Last year, Scarlett Johansson was publicly denounced for her whitewashed role in Ghost in the Shell, a live-action iteration of the Japanese classic anime franchise by the same name. Now (as if she didn’t learn from the last time), the actress is facing more criticism, as she is slated to star in Rub & Tug, a biopic about a transgender man—and crime boss—who presided over Pittsburgh’s underground sex work industry throughout the 1970s.
The problem with this entire situation should be immediately apparent. The practice of casting cisgender actors as trans people perpetuates the idea that trans people, somehow, are pretending to be something they aren’t; that being trans is inherently an act or performance.
“You will exacerbate the cultural belief that trans women are really men, which is the root of violence against us,” said Jen Richards, a trans actress and writer, in a tweet from 2016.
This mythology has long been a part of conversations between heterosexual men. Transgender people, particularly women, collapse into the language of their comedy: the idea that trans folk aren’t “really” the gender they identify with produces a sort of anxiety, which is then weaponized into violence. So when Scarlett Johansson accepts a role as a trans man, and when news outlets deploy language about the film as the story of a woman who “used a male identity,” rather than identifying the subject as a transgender man, it has real repercussions beyond the big screen.
“I'm a filmmaker. I hold the freedom of art sacred, but I also recognize its power as a responsibility,” said Richards. “We shape perception, we are culpable.”
As it is, there’s a sizeable lineage of films where cisgender actors play trans people: Boys Don’t Cry in 1999, Normal in 2003, Transamerica in 2005. In 2014, Jared Leto won an Oscar for his performance as Rayon in Dallas Buyer’s Club, a film where (spoiler alert) a transgender woman’s tragic death, from HIV, ultimately teaches the other protagonist, and the audience, a lesson about tolerance.
I like these films, especially Dallas Buyer’s Club, and I’m happy they exist in the world for people to see them. I truly believe filmmakers, like any other artist, should be afforded certain liberties when it comes to their artistic expressions. But it’s also important to interrogate the cost of that freedom.
Empathy is inherent to the nature of narrative film and television, researchers say. Filmmakers, as storytellers, have the ability to build relationships between people and their subjects, teaching them to see beyond their differences. So in cases like Rub & Tug, or Dallas Buyer’s Club, or any number of other films that engage in this practice, it feels like a lost opportunity.
“The reality of lived trans experience is so much more interesting, so much more powerful, than the simulacrum Hollywood has peddled for decades,” wrote GLAAD’s Nick Adams, in a guest column at the Hollywood Reporter in 2016.
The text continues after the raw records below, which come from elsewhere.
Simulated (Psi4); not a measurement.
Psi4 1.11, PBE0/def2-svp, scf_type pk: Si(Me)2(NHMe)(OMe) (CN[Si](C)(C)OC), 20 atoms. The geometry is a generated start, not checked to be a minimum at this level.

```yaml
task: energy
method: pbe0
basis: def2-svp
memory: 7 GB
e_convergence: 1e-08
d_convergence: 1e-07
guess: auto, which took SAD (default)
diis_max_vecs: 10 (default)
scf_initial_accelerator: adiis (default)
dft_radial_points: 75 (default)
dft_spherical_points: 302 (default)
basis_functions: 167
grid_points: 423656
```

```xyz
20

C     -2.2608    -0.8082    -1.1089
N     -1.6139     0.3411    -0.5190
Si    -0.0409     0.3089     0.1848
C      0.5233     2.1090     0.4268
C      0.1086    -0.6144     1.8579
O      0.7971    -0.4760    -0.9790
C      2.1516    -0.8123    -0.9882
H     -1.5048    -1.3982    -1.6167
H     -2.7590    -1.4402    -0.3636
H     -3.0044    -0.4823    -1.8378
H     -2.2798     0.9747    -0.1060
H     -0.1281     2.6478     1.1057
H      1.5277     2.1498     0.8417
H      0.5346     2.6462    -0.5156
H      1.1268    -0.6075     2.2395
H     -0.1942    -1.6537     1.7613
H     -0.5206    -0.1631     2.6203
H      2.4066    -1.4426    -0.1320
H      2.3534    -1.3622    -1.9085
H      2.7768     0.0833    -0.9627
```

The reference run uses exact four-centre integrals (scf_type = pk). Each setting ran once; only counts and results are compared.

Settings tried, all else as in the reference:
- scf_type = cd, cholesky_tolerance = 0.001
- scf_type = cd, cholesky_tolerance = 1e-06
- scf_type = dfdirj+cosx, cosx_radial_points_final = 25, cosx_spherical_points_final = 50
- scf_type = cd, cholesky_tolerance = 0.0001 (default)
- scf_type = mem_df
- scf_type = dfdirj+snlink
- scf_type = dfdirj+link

Often the argument against assigning actual trans people these roles is that the job should simply go to “the actor best suited for it”—that the pool of trans A-listers is either marginal or nonexistent. This implies there aren’t any readily available trans actors who can do the job just as well as anyone else. Casting has to start somewhere, and at some point, the gatekeeper has to open the gates. If trans actors continue to be denied roles and opportunity, it becomes impossible for their profiles to grow in the entertainment industry.
It seems a far stretch of the imagination to think a cisgender actor can, in any meaningful way, understand the complexities and nuances of a trans person’s humanity. The distance between the two experiences just isn’t one that can be closed by hair and makeup.